- The Washington Times - Monday, May 8, 2017

A professor is resigning from the Duke Divinity School after colleagues and administrators tried to punish him for publicly criticizing a “training” program espousing a liberal view of racism.

Paul Griffiths, Warren professor of Catholic theology, is just the latest academic to find himself out of a job for refusing to toe the progressive line.

Peter Wood, president of the National Association of Scholars, said viewpoint intolerance is becoming more common in higher education as “politically correct administrations pull out all of the stops to silence the last few remaining non-progressives on their faculty.”

“Most of the silencing that occurs on college campuses occurs invisibly,” Mr. Wood said. “There is no public trace of it because people self-censor. Or if they come under pressure, they concede the point and shut up. A case like Griffiths’ stands out because Griffiths decided to go public.”

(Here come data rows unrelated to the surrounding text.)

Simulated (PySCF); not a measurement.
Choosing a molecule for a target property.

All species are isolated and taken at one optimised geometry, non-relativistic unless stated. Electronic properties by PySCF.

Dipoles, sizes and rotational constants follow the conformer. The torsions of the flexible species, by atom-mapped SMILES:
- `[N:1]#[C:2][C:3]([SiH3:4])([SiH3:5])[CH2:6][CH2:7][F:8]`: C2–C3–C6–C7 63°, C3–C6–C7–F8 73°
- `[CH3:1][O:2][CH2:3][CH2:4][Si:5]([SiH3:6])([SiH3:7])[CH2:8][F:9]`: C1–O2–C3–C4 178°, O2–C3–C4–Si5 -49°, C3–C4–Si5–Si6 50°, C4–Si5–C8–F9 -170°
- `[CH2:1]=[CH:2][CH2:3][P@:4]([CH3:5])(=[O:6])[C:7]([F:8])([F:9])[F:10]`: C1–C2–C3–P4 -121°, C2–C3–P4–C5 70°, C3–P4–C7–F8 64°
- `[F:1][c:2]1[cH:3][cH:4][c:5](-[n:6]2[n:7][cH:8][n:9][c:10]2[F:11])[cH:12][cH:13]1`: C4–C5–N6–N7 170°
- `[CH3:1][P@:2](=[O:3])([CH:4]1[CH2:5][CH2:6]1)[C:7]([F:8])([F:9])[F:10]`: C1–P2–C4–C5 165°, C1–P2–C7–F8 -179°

“Public” is an understatement.

The theologian created a firestorm on the Durham, North Carolina, campus this year when he responded to a facultywide email, sent by associate professor Anathea Portier-Young, that encouraged attendance at a two-day anti-racism program.

“I exhort you not to attend this training,” Mr. Griffiths wrote in the Feb. 6 email. “Don’t lay waste your time by doing so. It’ll be, I predict with confidence, intellectually flaccid: there’ll be bromides, cliches, and amen-corner rah-rahs in plenty. When (if) it gets beyond that, its illiberal roots and totalitarian tendencies will show.”

Several colleagues replied that they were looking forward to the Racial Equity Institute training session, which was scheduled for March 4-5 from 8:30 a.m. to 5 p.m.

Elaine Heath, dean of the divinity school, took a different tack.

She condemned Mr. Griffiths for using mass email “in order to humiliate or undermine individual colleagues or groups of colleagues with whom we disagree.”

“The use of mass emails to express racism, sexism, and other forms of bigotry is offensive and unacceptable, especially in a Christian institution,” she wrote in the email, also sent Feb. 6.

Mr. Griffiths sent another facultywide email months later detailing the disciplinary procedures brought against him after the initial email exchange, which was first reported by Rod Dreher of the American Conservative.

Ms. Heath tried to schedule a meeting with Mr. Griffiths but refused to let him bring a sympathetic colleague, English professor Thomas Pfau, to serve as a witness. She eventually barred him from faculty meetings and threatened to take away his access to research funds.

“It is unacceptable for you to refuse to meet with me as the Dean of the Divinity School,” Ms. Heath wrote in a March 10 memo to Mr. Griffiths. “I cannot physically force you to meet with me, but your refusal to meet with me will have consequences.”

Ms. Portier-Young filed a complaint with the Office for Institutional Equity claiming the use of “racist and/or sexist speech in such a way as to constitute a hostile workplace,” Mr. Griffiths’ email said.

Neither of Mr. Griffiths complainants responded to a request for comment before press time.

Rather than go through with the disciplinary procedures, the theologian will resign after the 2017-18 academic year.

Mr. Griffiths joins a growing list of academics who have been forced out of the university for holding beliefs that run contrary to the prevailing campus orthodoxy.

Political science professor John McAdams was suspended from Marquette University in 2014 for writing a blog criticizing another instructor, Cheryl Abbate, who told a student not to oppose same-sex marriage because it would be “homophobic.”

Mr. McAdams sued the Catholic school, but a circuit court judge ruled Thursday in favor of the university despite two affirmations of academic freedom in the faculty handbook.

His attorneys plan to appeal the decision.

Valerie Cooper, Duke Divinity School associate professor of religion and society and black church studies, said the university’s treatment of Mr. Griffiths did not violate its commitment to academic freedom because the progressive view of diversity is not a subject up for debate.

“As you read Prof. Paul Griffiths’ complaint, below, please bear in mind that Duke University has a clear statement in favor of diversity, equity, and inclusion,” Ms. Cooper wrote on Facebook this month. “Because this statement *is* Duke University policy, being against diversity isn’t an issue of academic freedom. It is academic malpractice. If you can’t abide by Duke’s policies, you shouldn’t work for Duke.”

Mr. Wood said the Marquette and Duke incidents show the university’s willingness to bend the meaning of academic freedom to the tenets of progressivism.

“No matter how hard and fast academic freedom may be specified and a university avows of its relationship to faculty members,” he said, “if a faculty member expresses an unpopular opinion, or an opinion disliked by the administration, some evasion of the rule will be invented for that purpose.

“The only thing you can count on is that all of the exceptions will be exceptions favored by the academic left.”